Leakage-Resilient Secret Sharing with Constant Share Size

TL;DR

This paper develops leakage-resilient secret sharing schemes with constant share sizes using algebraic geometric codes over extension fields, offering advantages over prime field constructions, and analyzes their leakage resilience through Fourier analysis.

Contribution

It introduces leakage-resilient secret sharing schemes based on AG codes over extension fields with constant share sizes and unbounded participants, and provides a Fourier analysis of their leakage resilience.

Findings

AG codes over extension fields yield smaller reconstruction parameters.

The schemes have constant share sizes regardless of the number of players.

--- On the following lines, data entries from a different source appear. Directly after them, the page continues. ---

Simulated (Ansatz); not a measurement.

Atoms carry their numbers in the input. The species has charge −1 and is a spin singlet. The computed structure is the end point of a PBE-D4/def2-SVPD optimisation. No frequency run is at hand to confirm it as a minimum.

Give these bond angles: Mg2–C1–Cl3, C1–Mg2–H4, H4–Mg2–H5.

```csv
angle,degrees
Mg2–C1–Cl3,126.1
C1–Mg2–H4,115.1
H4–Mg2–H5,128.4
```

Fourier analysis confirms stronger leakage resilience under certain assumptions.

Abstract

We consider the leakage resilience of AG code-based ramp secret sharing schemes extending the leakage resilience of linear threshold secret sharing schemes over prime fields done by Benhamouda et al. Since there is not any explicit efficient construction of AG codes over prime fields, we consider constructions over prime fields with the help of concatenation method and those over field extensions. Extending the Fourier analysis done by Benhamouda et al., concatenated algebraic geometric codes over prime fields do produce some nice leakage-resilient secret sharing schemes. One natural and curious question is whether AG codes over extension fields produce better leakage-resilient secret sharing schemes than the construction based on concatenated AG codes. Such construction provides several advantages compared to the construction over prime fields using concatenation method. First, AG codes over extension fields give secret sharing schemes with smaller reconstruction for a fixed privacy parameter t. Second, concatenated AG codes do not enjoy strong multiplicity and hence they are not applicable to secure MPC schemes. It is also confirmed that indeed AG codes over extension fields have stronger leakage-resilience under some reasonable assumptions. These three advantages strongly motivate the study of secret sharing schemes from AG codes over extension fields. The current paper has two main contributions: 1, we obtain leakage-resilient secret sharing schemes with constant share sizes and unbounded numbers of players. Like Shamir secret scheme, our schemes enjoy multiplicity and hence can be applied to MPC. 2, via a sophisticated Fourier Analysis, we analyze the leakage-resilience of secret sharing schemes from codes over extension fields. This is of its own theoretical interest independent of its application to secret sharing schemes from algebraic geometric codes over extension fields.